CGATOxford / CGATPipelines

Collection of CGAT NGS Pipelines
MIT License
43 stars 18 forks source link

Pipeline.RuffusLoggingFilter raises error when file paths exceed 85 characters #33

Closed jethrojohnson closed 9 years ago

jethrojohnson commented 9 years ago

Ruffus tasks involving file paths > 85 characters are failing when running 'make'.

It seems that either ruffus's pipeline_printout() or StringIO.getValue() splits lines > 85 characters, meaning the string argument (ruffus_text) passed to RuffusLoggingFilter contains tab separations that are causing split_by_job to fail.

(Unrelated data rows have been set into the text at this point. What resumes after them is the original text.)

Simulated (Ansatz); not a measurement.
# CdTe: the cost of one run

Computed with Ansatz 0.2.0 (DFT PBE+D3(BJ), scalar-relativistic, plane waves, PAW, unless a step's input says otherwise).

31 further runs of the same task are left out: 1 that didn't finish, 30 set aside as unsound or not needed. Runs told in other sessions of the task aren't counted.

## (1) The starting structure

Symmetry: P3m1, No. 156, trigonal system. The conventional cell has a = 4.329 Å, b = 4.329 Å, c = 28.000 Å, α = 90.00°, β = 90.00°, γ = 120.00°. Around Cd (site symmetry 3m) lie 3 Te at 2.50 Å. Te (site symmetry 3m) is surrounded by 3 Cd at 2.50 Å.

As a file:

For example, the following task works fine:

@transform("aaaaaaaaaaaaaaaaaaaaaaaaaaaaaaaaaaaaaaaaaaaaaaaaaaaaaaaaaaaaaaaaaaaaaaaaaa/dummy.gz",
           regex("(.+)/(.+).gz"),
           r"\1/\2_out.gz")
def shortTask(infile, outfile):
    pass

giving:

Job  = [aaaaaaaaaaaaaaaaaaaaaaaaaaaaaaaaaaaaaaaaaaaaaaaaaaaaaaaaaaaaaaaaaaaaaaaaaa/dummy.gz -> aaaaaaaaaaaaaaaaaaaaaaaaaaaaaaaaaaaaaaaaaaaaaaaaaaaaaaaaaaaaaaaaaaaaaaaaaa/dummy_out.gz]

Whereas:

@transform("aaaaaaaaaaaaaaaaaaaaaaaaaaaaaaaaaaaaaaaaaaaaaaaaaaaaaaaaaaaaaaaaaaaaaaaaaa/dummyfile.gz",
           regex("(.+)/(.+).gz"),
           r"\1/\2_out.gz")
def longTask(infile, outfile):
    pass

results in:

'              [aaaaaaaaaaaaaaaaaaaaaaaaaaaaaaaaaaaaaaaaaaaaaaaaaaaaaaaaaaaaaaaaaaaaaaaaaa/dummyfile               .gz             ->               aaaaaaaaaaaaaaaaaaaaaaaaaaaaaaaaaaaaaaaaaaaaaaaaaaaaaaaaaaaaaaaaaaaaaaaaaa/dummyfile_               out.gz]'

causing the following error:

Traceback (most recent call last):
  File "/ifs/devel/projects/proj025/pipeline_p25.py", line 1753, in <module>
    sys.exit( P.main(sys.argv) )
  File "/ifs/devel/jethro/CGATPipelines/CGATPipelines/Pipeline.py", line 2468, in main
    exchange=options.rabbitmq_exchange)
  File "/ifs/devel/jethro/CGATPipelines/CGATPipelines/Pipeline.py", line 2115, in __init__
    for task_name, task_status, jobs in split_by_task(ruffus_text):
  File "/ifs/devel/jethro/CGATPipelines/CGATPipelines/Pipeline.py", line 2098, in split_by_task
    yield task_name, task_status, list(split_by_job(block))
  File "/ifs/devel/jethro/CGATPipelines/CGATPipelines/Pipeline.py", line 2073, in split_by_job
    raise AttributeError("could not parse '%s'" % line)

This issue can be fixed by prepending the regex in split_by_job() with \s*. However, I don't know if it's part of a wider problem

AndreasHeger commented 9 years ago

Thanks Jethro, that should be the only instance where this is a problem.

I will create a fix and pull request.

AndreasHeger commented 9 years ago

Please see #34, does it work?

jethrojohnson commented 9 years ago

Thanks Andreas - the above example (longTask) works fine on branch AH-FixForIssue33.

AndreasHeger commented 9 years ago

Thanks, closed!